In the spirit of the Freedom Riders, 22 District-area African-American and Jewish high school students recently embarked on a journey to retrace the steps their ancestors took in their shared trek toward equality, justice and racial harmony.
The students, participants in Operation Understanding, D.C.’s initiative to create new social justice leaders, will this month visit battlegrounds of the civil rights movement and explore the diversity of the Black and Jewish communities.
The trip is the second phase of the annual, year-long program, which begins with a six-month classroom stint, in which students participate in workshops, meetings, lectures and activities all geared toward building leadership skills and developing an understanding of the African-American and Jewish histories.
“No one is born a tremendous leader,” said Rachael Feldman, executive director of OUDC. “Many of our students recognize Martin Luther King Jr. as an icon, but they don’t realize that he started out as a 25-year-old pastor.”

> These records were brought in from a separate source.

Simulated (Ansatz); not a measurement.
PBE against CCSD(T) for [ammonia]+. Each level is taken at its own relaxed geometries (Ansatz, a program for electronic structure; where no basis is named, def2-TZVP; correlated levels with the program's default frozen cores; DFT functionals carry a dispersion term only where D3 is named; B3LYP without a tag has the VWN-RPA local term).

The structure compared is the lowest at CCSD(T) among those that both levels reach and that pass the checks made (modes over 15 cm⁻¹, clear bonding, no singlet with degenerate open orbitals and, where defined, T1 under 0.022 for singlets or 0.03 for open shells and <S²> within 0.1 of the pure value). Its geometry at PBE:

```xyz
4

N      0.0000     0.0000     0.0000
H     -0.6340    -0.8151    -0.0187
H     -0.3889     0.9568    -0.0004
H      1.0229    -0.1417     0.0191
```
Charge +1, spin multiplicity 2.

Students will learn more about King and his legacy at the Lorraine Hotel in Memphis, Tenn., which is one of their 15 stops throughout the country on their journey.
Students also make stops in New York City; Greensboro and Charlotte, N.C.; Atlanta and Clayton, Ga.; Birmingham, Montgomery, and Selma, Ala.; and Philadelphia, Jackson, Sunflower, Greenwood and Greenville, Miss.
OUDC’s main goal is for students to put what they experience on the journey into context through the knowledge they’ve gained in the previous six months.
“They’ve learned all about slavery, reconstruction and the Holocaust,” said Feldman. “But during this journey, we really want the academic information to jump off the page and come to life for them.”
During their tour students will meet pillars of various movements for equality, past and present including: James Young, the recently-elected first African-American mayor of Philadelphia, Miss.; Joe Levin, co-founder of the Southern Poverty Law Center; and Rev. Samuel “Billy” Kyles, who was with Martin Luther King Jr. during his last moments.
Upon returning from their journey, students will engage in OUDC’s speechmaking and facilitation retreat, where they’ll learn to speak publicly, to facilitate discussions, lead diversity workshops, and handle racist remarks effectively.
“This program has changed our students’ lives in terms of empowering them,” said Feldman. “Many of the figures they learn about and meet made an impact on the world when they were young, high-school students. This program has taught them not to sit back and rest on their laurels, but to get up, speak out, and take action.”
Program alum Monique McCants said upon her return last summer, “In learning about our own histories and social justice movements, I have become inspired to change society for the better. Imagine a world without discrimination, racial profiling or sexism? Is it even possible? I have high expectations for the members of my OUDC class, as well as for my generation. With a worthy cause and a passion, we truly can create change in our nation and the world, just as the youth of the past did.”